Glasgow personal finance author David Sawyer has sold the rights to the first translation of his self-published book – in South Korea.
Seoul-based publisher Rok Media is having RESET translated and copies are expected to be on sale in the new year. It is the first foreign language deal for the book, which is aimed at midlife professionals aged 35–60 who are stuck in a rut and looking to restart their lives halfway through. The book’s one-year plan sets the ideas behind the US financial independence movement in a UK context.
It has sold 7,600 copies worldwide since Zude PR owner Sawyer, 47, published in August last year. The tally for the first 15 months is about 30 times what might be expected for a self-published book in its lifetime.
Sawyer, who who lives near Clarkston south of Glasgow, said: “When I got the call to say a Korean publishing house wanted to take on my book, I nearly fell off my chair. All I could manage to blurt out was, ‘north or south?’
“But when I looked into it, I could see the potential. South Korea has a population of 50 million and people there are committed to self-improvement and getting their finances in order.Fingers crossed that the translator does a good job and sales do even better over there than in the UK and US. I can’t wait to see the front cover.”
The Korean deal, which is RESET’s first foreign language translation, was brokered by Charlotte Staley at UK-based independent publisher Harriman House. The Korean agent that found the right publisher was literary agency Imprima.
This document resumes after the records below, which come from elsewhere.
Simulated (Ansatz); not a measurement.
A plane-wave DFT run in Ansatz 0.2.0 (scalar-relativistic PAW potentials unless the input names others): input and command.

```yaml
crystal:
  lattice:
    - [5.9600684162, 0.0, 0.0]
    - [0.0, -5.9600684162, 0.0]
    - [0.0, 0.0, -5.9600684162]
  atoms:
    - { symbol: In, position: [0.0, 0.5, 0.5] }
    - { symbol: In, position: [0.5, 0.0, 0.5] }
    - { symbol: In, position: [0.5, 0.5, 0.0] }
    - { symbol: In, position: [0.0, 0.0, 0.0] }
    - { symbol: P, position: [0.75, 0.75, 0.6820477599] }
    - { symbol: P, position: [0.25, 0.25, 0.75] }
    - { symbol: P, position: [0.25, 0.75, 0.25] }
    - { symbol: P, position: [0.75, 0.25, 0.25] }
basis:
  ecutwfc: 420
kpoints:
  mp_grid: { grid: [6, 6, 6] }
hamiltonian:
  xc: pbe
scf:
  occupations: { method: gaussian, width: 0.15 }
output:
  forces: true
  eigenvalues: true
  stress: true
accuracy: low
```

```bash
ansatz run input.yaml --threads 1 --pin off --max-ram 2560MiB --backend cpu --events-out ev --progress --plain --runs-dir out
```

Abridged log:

Three months after its publication in August this year, the audiobook version narrated by Sawyer is nearing 1,000 sales.
He added: “It was a bit of a gamble because I didn’t know if people would want to buy it and the time investment was significant. However, Ross Cameron at Riverside Music College in Busby did an excellent job and the sound quality exceeds audiobooks produced by some of the big publishing houses.”